Microsoft is making upgrades to Translator and other Azure AI services powered by a new family of artificial intelligence models its researchers have developed called Z-code, which offer the kind of performance and quality benefits that other large-scale language models have but can be run much more efficiently.
“Our goal is to help everyone and every organization on the planet to communicate better, and to achieve that goal there are really two important dimensions — we want the quality of translations to be as good as possible and we want to support as many languages as possible,” said Xuedong Huang, Microsoft technical fellow and Azure AI chief technology officer.
Z-code takes advantage of shared linguistic elements across multiple languages via transfer learning —which applies knowledge from one task to another related task — to improve quality for machine translation and other language understanding tasks. It also helps extend those capabilities beyond the most common languages across the globe to underrepresented languages that have less available training data.
“With Z-code we are really making amazing progress because we are leveraging both transfer learning and multitask learning from monolingual and multilingual data to create a state-of-the-art language model that we believe has the best combination of quality, performance and efficiency that we can provide to our customers,” Huang said.
These models use a sparse “Mixture of Experts” approach that is more efficient to run because it only needs to engage a portion of the model to complete a task, as opposed to other architectures that have to activate an entire AI model to run every request. This architecture allows massive scale in the number of model parameters while keeping the amount of compute constant.
To put these models in production, Microsoft is using NVIDIA GPUs and Triton Inference Server to deploy and scale them efficiently for high-performance inference.
Microsoft has recently deployed Z-code models to improve common language understanding tasks such as name entity recognition, text summarization, custom text classification and key phrase extraction across its Azure AI services. But this is the first time a company has publicly demonstrated that it can use this new class of Mixture of Experts models to power machine translation products.
The new Z-code-based translation model is now available, by invitation initially, to customers using document translation in Translator, a Microsoft Azure Cognitive Service which is a part of Azure AI.
Microsoft’s Z-code models consistently improved translation quality over current production models, according to common industry metrics. In contrast with typical multilingual transfer learning approaches, which typically show AI quality gains in languages that have fewer direct translation examples available for training, the Z-code Mixture of Experts models show consistent gains even in the largest languages.
Human evaluators in a blind test commissioned by Microsoft found that the Z-code Mixture of Experts models improved translations across languages, with an average gain of 4%. For instance, the models improved English to French translations by 3.2 %, English to Turkish by 5.8 %, Japanese to English by 7.6%, English to Arabic by 9.3% and English to Slovenian by 15%.

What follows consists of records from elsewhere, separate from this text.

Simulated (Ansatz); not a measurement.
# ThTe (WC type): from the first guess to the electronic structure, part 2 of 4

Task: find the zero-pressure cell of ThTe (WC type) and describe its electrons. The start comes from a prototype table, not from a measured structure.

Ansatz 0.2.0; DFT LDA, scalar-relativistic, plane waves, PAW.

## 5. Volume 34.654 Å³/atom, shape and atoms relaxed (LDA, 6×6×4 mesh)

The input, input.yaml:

Creating more powerful and integrative AI systems
Z-code is part of Microsoft’s larger XYZ-code initiative that seeks to combine models for text, vision, audio and multiple languages to create more powerful and integrative AI systems that can speak, hear, see and understand people better.
Over the past five years, Microsoft has developed models that have matched human performance in conversational speech recognition, machine translation, image captioning, SuperGLUE natural language understanding and commonsense question answering. These breakthroughs provide the foundation to realize more ambitious AI systems that can achieve multisensory and multilingual learning that is closer to how people learn and understand, Huang said.
“Those are the pieces, the building blocks that we are using to build a truly differentiated intelligence…and to form production systems that are cost efficient,” Huang said.
Z-code models were developed as part of Microsoft’s AI at Scale and Turing initiatives, which seek to develop large models that are pretrained on vast amounts of textual data to understand nuances of language — which can be integrated in multiple Microsoft products and also made available to customers for their own uses.
The same underlying model can be fine-tuned to perform different language understanding tasks such as translating between languages, summarizing a speech, offering ways to complete a sentence or generating suggested tweets, instead of having to develop separate models for each of those narrow purposes.